Facing a Lawsuit from Student Newspaper, Purdue Ready to Release Controversial Video
In the wake of a lawsuit filed by The Purdue Exponent, Purdue University is now offering to release video footage that captures a controversial incident earlier this year involving a student photographer and campus police.
As I previously posted, the Exponent student newspaper recently filed its first lawsuit against the school in its 125-year history to obtain a surveillance video allegedly showing one of its staffers “pushed to the ground, verbally abused and threatened” by members of Purdue’s security team.
This past January, Exponent photo editor Hiraku ‘Michael’ Takeda was snapping pictures at the scene of a campus shooting when he said “several police officers confronted him, pointing a stun-gun at him. They then forced him to the ground and confiscated the two cameras he had.”
Soon after the incident, The Indianapolis Star confirms, an internal police investigation “found Takeda’s ‘detention was not unwarranted,’ that Takeda did not heed officers’ verbal commands, attempted to flee and that there was ‘insufficient evidence to confirm or refute’ the allegations” of improper behavior.
According to the Exponent, the point of the lawsuit is to help clear up those perceived insufficiencies, letting the public decide for themselves if officers were overly — perhaps even illegally — zealous in their initial takedown of Takeda.
Purdue officials initially refused to release the video, arguing it was “part of a murder investigation and thus not subject to public document release requirements.”

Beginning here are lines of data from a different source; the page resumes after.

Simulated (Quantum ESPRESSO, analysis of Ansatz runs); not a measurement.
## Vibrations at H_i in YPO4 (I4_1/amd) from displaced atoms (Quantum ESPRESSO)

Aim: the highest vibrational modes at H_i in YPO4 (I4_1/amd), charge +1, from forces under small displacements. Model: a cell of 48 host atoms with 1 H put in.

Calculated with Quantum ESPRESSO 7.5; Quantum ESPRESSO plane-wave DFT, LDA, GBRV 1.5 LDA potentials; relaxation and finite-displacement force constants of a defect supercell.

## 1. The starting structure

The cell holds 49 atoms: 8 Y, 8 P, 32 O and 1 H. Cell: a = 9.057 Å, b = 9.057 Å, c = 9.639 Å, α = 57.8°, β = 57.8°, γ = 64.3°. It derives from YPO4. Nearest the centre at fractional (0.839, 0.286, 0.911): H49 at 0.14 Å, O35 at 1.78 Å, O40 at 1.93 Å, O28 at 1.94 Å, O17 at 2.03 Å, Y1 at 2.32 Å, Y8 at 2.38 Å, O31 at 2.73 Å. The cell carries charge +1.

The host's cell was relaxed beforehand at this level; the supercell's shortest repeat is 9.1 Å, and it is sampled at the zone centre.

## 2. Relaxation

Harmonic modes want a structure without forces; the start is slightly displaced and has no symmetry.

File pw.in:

Yet, the lawsuit — and I’m guessing the accompanying negative press — appears to have changed their minds. University legal counsel is now asking a judge for “authorization to take the extraordinary measure of releasing this video into the public record in the hope of clearing this matter up once and for all.”
An Exponent report says the school just wants to receive the blessing of local police and a county prosector before posting the footage online for all to see. Exponent publisher and general manager Pat Kuhnle: “I’m hopeful that the public will be able to view what happened that day. I think what people will see will be in stark contradiction to the February police report on the incident.”